Risk tolerance and model performance

When predicting user behavior, there is always a degree of uncertainty that requires a trade-off: you must decide whether to include fewer users in a predicted group for higher overall accuracy, or to include more users for lower overall accuracy.

Risk tolerance levels

Firebase Predictions defines risk tolerance levels based on two metrics:

  • The true positive rate of a prediction is the proportion of users that performed an action that were successfully predicted to perform that action (for example, the proportion of users who made a purchase that Firebase predicted would make a purchase).
  • The false positive rate of a prediction is the proportion of users that did not perform an action that were incorrectly predicted to perform that action (for example, the proportion of users who didn't make a purchase that Firebase predicted would make a purchase).

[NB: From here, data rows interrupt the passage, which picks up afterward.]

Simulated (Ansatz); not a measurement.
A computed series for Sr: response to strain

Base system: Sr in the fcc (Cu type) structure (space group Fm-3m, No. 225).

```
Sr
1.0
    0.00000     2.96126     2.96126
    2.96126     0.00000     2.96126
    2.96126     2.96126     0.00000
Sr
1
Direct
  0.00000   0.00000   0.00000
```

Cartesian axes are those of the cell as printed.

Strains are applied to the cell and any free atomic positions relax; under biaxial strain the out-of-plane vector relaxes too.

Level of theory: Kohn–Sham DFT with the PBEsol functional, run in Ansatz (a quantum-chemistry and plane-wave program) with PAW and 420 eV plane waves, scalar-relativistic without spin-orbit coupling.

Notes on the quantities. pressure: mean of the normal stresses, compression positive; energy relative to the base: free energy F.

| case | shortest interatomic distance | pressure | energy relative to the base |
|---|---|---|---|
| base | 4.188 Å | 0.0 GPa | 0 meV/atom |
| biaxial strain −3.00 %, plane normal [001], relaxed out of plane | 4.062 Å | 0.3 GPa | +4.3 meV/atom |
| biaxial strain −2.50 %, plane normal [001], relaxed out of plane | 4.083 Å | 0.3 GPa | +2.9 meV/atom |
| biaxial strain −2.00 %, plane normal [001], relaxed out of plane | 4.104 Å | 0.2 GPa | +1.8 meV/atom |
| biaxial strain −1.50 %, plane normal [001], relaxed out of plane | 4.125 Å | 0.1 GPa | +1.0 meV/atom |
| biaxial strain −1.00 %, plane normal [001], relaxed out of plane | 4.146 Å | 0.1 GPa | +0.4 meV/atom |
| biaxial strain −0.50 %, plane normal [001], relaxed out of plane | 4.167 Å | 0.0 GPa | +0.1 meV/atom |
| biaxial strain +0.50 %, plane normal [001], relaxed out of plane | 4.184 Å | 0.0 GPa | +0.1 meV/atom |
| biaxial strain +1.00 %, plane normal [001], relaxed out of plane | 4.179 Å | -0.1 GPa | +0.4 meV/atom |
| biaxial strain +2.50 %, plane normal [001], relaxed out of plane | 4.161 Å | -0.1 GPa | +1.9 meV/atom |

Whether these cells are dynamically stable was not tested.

You tell Predictions how much uncertainty you are willing to tolerate when targeting users by choosing a risk tolerance level for a prediction. Each risk tolerance level guarantees that the false positive rate won't exceed some maximum threshold. Given that fixed false positive threshold, Predictions will target as many users as possible to maximize the true positive rate without exceeding the false positive threshold. If the maximum achievable true positive rate fails to meet a minimum threshold, the risk profile is disabled and no users will be targeted with the risk profile. In this way, risk profiles provide a mechanism for ensuring that any targeting you apply has a certainty threshold that, if unmet, disables targeting.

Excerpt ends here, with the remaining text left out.